Stranger than Fiction
- monmouthwritersgro
- Jun 4, 2018
- 4 min read

As a fiction writer, you want to tell a story that will evoke the same feelings in your readers that you've experienced when you've escaped reality with a good book. The ones that had you turning pages long into the night, that made you laugh or cry. The ones that took you on a journey to another world with characters you don't want to have to say goodbye to.
So as a writer we sit down and think of plots and characters to create an engaging story and then someone reads it and plants the seed of writer's doubt in your head, telling you that what you've written is too weird to believe and that it would never happen in real life.
Since when did dragons exist? How often have you fallen through a looking glass? Do you time travel often? I think you get the point.
As long as you believe in your own story and write it in such a way to make it believable to the reader then you'll create something fantastical. Remember that everyone's a critic but don't be your own and fuel that writer's doubt whilst you're writing. Remember you can make anything happen just by writing words on a page even if you're writing a romance or a thriller as opposed to fantasy or sci-fi. If you're looking for inspiration to write something out of the ordinary then this is something that recently happened to me . . .
I was stuck in morning traffic and saw a bright green camper van pull up in the lane next to me. Nothing unusual in that I know. This, however, belonged to someone that sought out and communicated with aliens as the glossy black stickers plastered over it proudly shouted. We both slowly filtered our way through to the roundabout and I wished I'd had the opportunity to take a photo of it.
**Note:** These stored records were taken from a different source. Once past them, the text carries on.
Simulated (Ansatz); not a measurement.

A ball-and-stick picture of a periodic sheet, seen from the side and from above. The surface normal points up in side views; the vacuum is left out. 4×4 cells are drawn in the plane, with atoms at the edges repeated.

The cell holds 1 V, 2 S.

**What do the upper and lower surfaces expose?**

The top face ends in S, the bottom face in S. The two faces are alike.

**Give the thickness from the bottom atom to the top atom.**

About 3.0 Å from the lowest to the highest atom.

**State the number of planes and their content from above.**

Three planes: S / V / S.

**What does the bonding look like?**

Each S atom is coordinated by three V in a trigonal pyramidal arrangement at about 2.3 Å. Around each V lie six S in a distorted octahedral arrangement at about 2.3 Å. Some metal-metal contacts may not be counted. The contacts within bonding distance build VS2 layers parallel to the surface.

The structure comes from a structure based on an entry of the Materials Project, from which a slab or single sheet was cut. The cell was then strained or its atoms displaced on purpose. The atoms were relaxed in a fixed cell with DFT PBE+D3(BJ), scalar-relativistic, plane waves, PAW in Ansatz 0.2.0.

That evening I arrived at my writing group eager to hear what everyone had written on the topic of 'Birthday Card'. It has always amazed me that everyone in the group always produces something on the same topic but they are all so very different. What I really didn't expect to hear was a story that featured aliens! Not something you tend to work into a storyline when the given topic is birthday card.
As usual, I forgot to ask for a contribution from the writing group to be published on the website so an email request was sent and the lucky victim asked if they could pick out something they had written previously to which I agreed. I was checking my emails a few days later to see if they had forwarded their story when my mother rang. It was bad news. Shep, our beloved border collie suffered heart failure and had to be put to sleep. He had been pining the loss of my grandfather who had passed away just 6 months before. We all gathered at the family farm to say a teary farewell before we laid him to rest in a peaceful spot at the end of the garden.
The following morning I was glad for once to have the afternoon off work for a dentist appointment and decided not to mention to my work colleagues about being upset about Shep passing away. I only had to endure the morning and really didn't want to talk about it. However, as the morning progressed the conversation turned to dogs; how sad it was to lose them and about a one-eyed collie pup that a local farm was looking to re-home as he couldn't be trained to work with the animals. At this point I couldn't listen any longer, feeling my face flush and tears start to well. I left my desk and went for a walk around to compose myself. Memories of Shep and Bamp (a Welsh term for grandfather) filling my thoughts. Despite living in South Wales it's not that often these days that I've come across others calling their grandfather 'bamp' and so it was surprising and comforting when a funeral car drove slowly beside me whilst I walked on the pavement, the flowers on the coffin arranged to spell out 'BAMP'.
Co-incidents maybe, but I took it as a message from my grandfather that he and Shep had been missing each other and now they were together again keeping each other company.
I managed after that to make it through the rest of the morning without breaking into floods of tears and before going to the dentist I sat down in a posh coffee shop for lunch. Waiting for my panini to cool down I went through my emails and found a reply with an attachment to my request for a contribution to publish on the website. Opening the attachment, which was a random choice not on the topic that had been set, I read through a story about a couple that met in a coffee shop and the main character making it known her views about posh coffee! As I sip my black coffee I'm reminded of my husband moaning about the same thing and his flat refusal to pay what he refers to as posh coffee shop prices.
So my conclusion from this is that maybe I should pay attention to signs of alien life because there are definitely people watching over us, even if it's just our loved ones. As for the price of coffee? You're either with me or against me on that one.
Whatever it all means it just goes to show that even if you're not writing fantasy or sci-fi that you can still include strange twists and turns to your storyline because why should real life be stranger than fiction?